Executive summary republished from KI Intelligence Brief No. 03. The full report is available as PDF below.
Executive Summary
Namibia's critical minerals position rests on three policy instruments issued by three different ministries and enforced through ministerial discretion rather than codified law. The Minerals Beneficiation Strategy sits at the Ministry of Industrialisation and Trade. The 6 June 2023 Cabinet Decision on unprocessed mineral exports is enforced by the Ministry of Industries, Mines and Energy. National Development Plan 6, launched 21 July 2025, is owned by the National Planning Commission. None is embedded in a statute. None carries a hard deadline of the kind that anchors Zimbabwe's regime.
Beneath this policy stack, the lithium ecosystem has thinned considerably since 2024. Lepidico Limited, the Australian-listed operator of the Karibib project, entered voluntary administration on 3 December 2024. Creditors voted for liquidation on 15 May 2025. The parent's shares were declared worthless in June 2025 and the group was wound up in August 2025. The Karibib asset itself sits under a conditional option to International Lithium Corp, a Canadian junior, with an adverse Singapore International Arbitration Centre ruling against Lepidico Namibia in a Chinese offtake dispute hanging over the transaction.
Xinfeng Investments Namibia, whose mining licence 243 was revoked in April 2023 and reinstated by the High Court in June 2023, admitted in December 2024 to mining beyond its licensed area at Uis. It continues to operate. Andrada Mining's Uis operation is currently the sole Namibian lithium project producing commercial concentrate at meaningful grade, with a Lithium Ridge drilling programme expanded to 16,500 metres and high-grade intercepts reported through mid-2026.
Around this operational picture, the diplomatic architecture is substantial and largely delivered on non-lithium substance. The EU-Namibia Strategic Partnership on Sustainable Raw Materials Value Chains and Renewable Hydrogen, signed at COP-27 in November 2022, mobilised €1 billion in commitments from the EU, member states and European financial institutions, plus a €500 million European Investment Bank facility. Its concrete lithium-specific deliverable to date is a Walvis Bay port masterplan study led by Port of Antwerp and Bruges International. The US posture, articulated most visibly by Ambassador John Giordano at an April 2026 embassy summit, has moved from strategic language to explicit calls for "execution" — with no committed US capital or named US operator in the Namibian lithium sector as of the research cut-off. Chinese engagement in Namibian lithium specifically continues through a single dominant operator, Xinfeng, whose licence status remains contested. Chinese engagement in Namibia's wider critical minerals sector is broader and is addressed as a candidate for a subsequent Koussi brief.

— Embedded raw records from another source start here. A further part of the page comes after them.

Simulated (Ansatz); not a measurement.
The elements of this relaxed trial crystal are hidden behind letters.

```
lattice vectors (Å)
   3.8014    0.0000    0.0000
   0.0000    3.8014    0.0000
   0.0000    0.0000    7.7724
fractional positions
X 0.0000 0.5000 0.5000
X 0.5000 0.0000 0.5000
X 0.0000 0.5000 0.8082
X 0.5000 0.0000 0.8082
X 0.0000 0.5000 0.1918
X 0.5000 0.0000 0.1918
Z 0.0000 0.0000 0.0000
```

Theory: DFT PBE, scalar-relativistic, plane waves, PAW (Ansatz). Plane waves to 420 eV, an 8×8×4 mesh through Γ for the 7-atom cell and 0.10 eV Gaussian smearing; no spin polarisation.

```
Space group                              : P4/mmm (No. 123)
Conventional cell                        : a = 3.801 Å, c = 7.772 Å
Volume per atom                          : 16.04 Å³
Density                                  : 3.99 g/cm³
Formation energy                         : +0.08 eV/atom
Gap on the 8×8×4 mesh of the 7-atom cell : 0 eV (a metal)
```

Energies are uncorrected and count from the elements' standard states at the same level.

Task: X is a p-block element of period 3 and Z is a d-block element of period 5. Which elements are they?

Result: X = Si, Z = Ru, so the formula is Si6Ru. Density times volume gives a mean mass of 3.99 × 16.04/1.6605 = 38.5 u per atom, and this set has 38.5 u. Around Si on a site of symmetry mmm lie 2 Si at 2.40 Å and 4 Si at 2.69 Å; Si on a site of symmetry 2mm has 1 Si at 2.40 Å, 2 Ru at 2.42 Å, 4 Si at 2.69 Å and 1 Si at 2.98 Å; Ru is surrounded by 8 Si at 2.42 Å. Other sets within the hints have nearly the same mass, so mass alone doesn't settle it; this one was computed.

This brief maps that picture. It does not argue that Namibia's position is failing or succeeding. It documents where the policy instruments sit, who enforces them, which operators are actually active, which deals are actually concluded, and where the gap between announcement and substance is widest. Where sources conflict, this brief uses the more conservative figure and flags the discrepancy. Where verification failed, this brief says so.
The reader should draw their own conclusions. The purpose of this brief is to make those conclusions reachable from the evidence.